FIGS. 11 through 16 show alternative configurations of the tank 10 hereof where a plurality of discrete support pedestals 14 are used to support the reservoir thereon. In FIGS. 11 through 16, a central support pedestal 78 has pedestal walls of panels 16 for bolted panel construction as described above, along with peripheral pedestals 80 situated radially outwardly therefrom, the support pedestals 80 also having walls of panels 16 for bolted panels construction as described above. The central support pedestal 78 may include the mechanical operation room, stairways or other features, and be provided with suitable access doors to gain entry. The peripheral pedestals 80 would typically not require access or house an equipment room. The peripheral pedestals 80 may be arranged in a circular pattern to be substantially equidistant from central support pedestal 78 as shown in FIGS. 11 and 12, and also in FIGS. 15 and 16, or be positioned in a rectangular orientation as shown by the central pedestal 78 and support pedestals 80 of FIGS. 13 and 14. The central pedestal 78 may be larger in diameter than the support pedestals 80, as shown in FIGS. 11 and 12, or be of substantially the same diameter as shown in FIGS. 13-16. A support grid 82 maybe provided of diagonally oriented pedestal stiffeners 84 to help reinforce and strengthen the plural pedestal construction. The pedestal stiffeners 84 may be bolted to the panels 16, or in addition or alternatively bolted to other pedestals stiffeners 84 intersecting therewith, and to pedestal stiffeners 44 within the pedestal walls. The pedestal stiffeners 84 may be of structural members such as I-beams or structural angles.

Bolted water tank technology is thus advanced by using specialized powder coating RTP which provides extended service life to steel storage tanks for storing potable water, or other panels which may be bolted together. The resistance to corrosion and extended service life provided by powder coated panels enables constructors to provide extended reservoir and pedestal warranties. The construction method of the present invention avoids the necessity of field construction personnel to work at elevated heights. The use of bolted technology and integrated construction of the elevated water tank 10 of the present invention, and in particular the outer pedestal 14 and the inner pedestal 42 permits construction almost entirely at grade level using synchronized hydraulic screw jacks and associated equipment such as jacks 66, which also provides a safer construction workplace than typical elevated construction techniques. Alternatively, the elevated water tank 10 of the present invention can be erected from RTP using traditional elevated construction methods. In either event the elevated water tank hereof provides the ability to mass produce elevated water tanks having long life coating protection, modular construction, and safe, fast and efficient construction methods.
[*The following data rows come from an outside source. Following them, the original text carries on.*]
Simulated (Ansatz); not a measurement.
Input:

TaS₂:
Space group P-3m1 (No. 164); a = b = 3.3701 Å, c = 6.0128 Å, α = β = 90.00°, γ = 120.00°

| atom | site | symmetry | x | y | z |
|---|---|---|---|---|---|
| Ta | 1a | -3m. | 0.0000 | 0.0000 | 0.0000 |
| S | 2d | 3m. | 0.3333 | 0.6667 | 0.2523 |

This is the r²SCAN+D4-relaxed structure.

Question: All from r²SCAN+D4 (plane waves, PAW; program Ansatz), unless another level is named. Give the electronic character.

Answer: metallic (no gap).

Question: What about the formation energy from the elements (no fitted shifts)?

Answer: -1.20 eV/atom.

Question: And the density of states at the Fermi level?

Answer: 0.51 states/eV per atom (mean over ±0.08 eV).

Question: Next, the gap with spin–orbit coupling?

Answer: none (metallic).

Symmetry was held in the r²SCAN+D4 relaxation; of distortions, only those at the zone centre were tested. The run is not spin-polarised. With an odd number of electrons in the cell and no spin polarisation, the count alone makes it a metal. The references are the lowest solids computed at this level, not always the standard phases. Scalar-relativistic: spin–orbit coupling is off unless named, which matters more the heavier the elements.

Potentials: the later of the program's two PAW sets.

The bolted panel pedestal construction hereof permits the invention to be used with virtually any type of elevated reservoir 12 located above the pedestal. Thus, the present invention provides a flexible and efficient method of construction for the pedestal regardless of whether bolted RTP construction is used for the reservoir or precast panels or other types of construction are used.

Although preferred forms of the invention have been described above, it is to be recognized that such disclosure is by way of illustration only, and should not be utilized in a limiting sense in interpreting the scope of the present invention. Obvious modifications to the exemplary embodiments, as hereinabove set forth, could be readily made by those skilled in the art without departing from the spirit of the present invention.

The inventor hereby states his intent to rely on the Doctrine of Equivalents to determine and assess the reasonably fair scope of his invention as pertains to any apparatus not materially departing from but outside the literal scope of the invention as set out in the following claims.

Claims

1. An elevated water tank comprising:

a foundation;

a reservoir for holding water therein; and

a support pedestal positioned on the foundation for supporting the reservoir thereabove, said support pedestal including a plurality of metal panels and bolts coupling said plurality of metal panels together.

2. An elevated water tank as set forth in claim 1, wherein said metal panels are of rolled tapered panel construction having surrounding margins, the margins of one of said panels overlapping at least one adjacent panel, and having a sealant between overlapping panels.

3. An elevated water tank as set forth in claim 1, wherein said metal panels are arranged side-by-side in bands, a plurality of said bands being arranged one atop another with the panels of a lowerband being in substantial vertical alignment with the panels of a band immediately thereabove.

4. An elevated water tank as set forth in claim 1, wherein said pedestal includes a plurality of substantially upright stiffeners extending upwardly from said foundation and wherein said metal panels are bolted to said upright stiffeners.

5. An elevated water tank as set forth in claim 1, wherein said reservoir is constructed of a plurality of metal panels which are bolted together and together with the pedestal has a continuous, integral outer wall.

6. An elevated water tank as set forth in claim 1, wherein said pedestal support includes an outer pedestal substantially in vertical alignment with an outer, water-containing wall of the reservoir.

7. An elevated support tank as set forth in claim 6, wherein said pedestal includes an inner support pedestal located interiorly of and spaced inwardly of said outer pedestal.

8. An elevated support tank as set forth in claim 1, wherein said pedestal is an inner pedestal located below and radially inward of an outer, water-containing wall extending upwardly from the foundation to a support floor of the reservoir.

9. An elevated support tank as set forth in claim 1, wherein said panels are substantially arcuate in plan and form an arcuate outer wall of the pedestal.

10. A method of constructing an elevated water tank, comprising the steps of:

providing a foundation;

bolting together a plurality of metal panels to form a support pedestal; and

constructing a reservoir atop the support pedestal.

11. A method of constructing an elevated water tank as set forth in claim 10, including the step of providing a plurality of circumferentially spaced upright stiffeners and supporting said stiffeners on said foundation, and bolting said panels to said stiffeners.

12. A method of constructing an elevated water tank as set forth in claim 10, including the step of placing at least some of said panels in overlapping relationship to one another, and providing a sealant between said overlapping panels.

13. A method of constructing an elevated water tank as set forth in claim 10, including the step of bolting the panels together to provide circumferentially extending bands, bolting a lower band of said panels to a next upper band of said panels, and then raising said lower band of said panels and said upper band of said panels and bolting a further band of said panels to said lower band of panels.

14. A method of constructing an elevated water tank as set forth in claim 10, wherein said pedestal is an outer pedestal, and including the step of bolting together a plurality of metal panels to provide an inner pedestal positioned interiorly of said outer pedestal.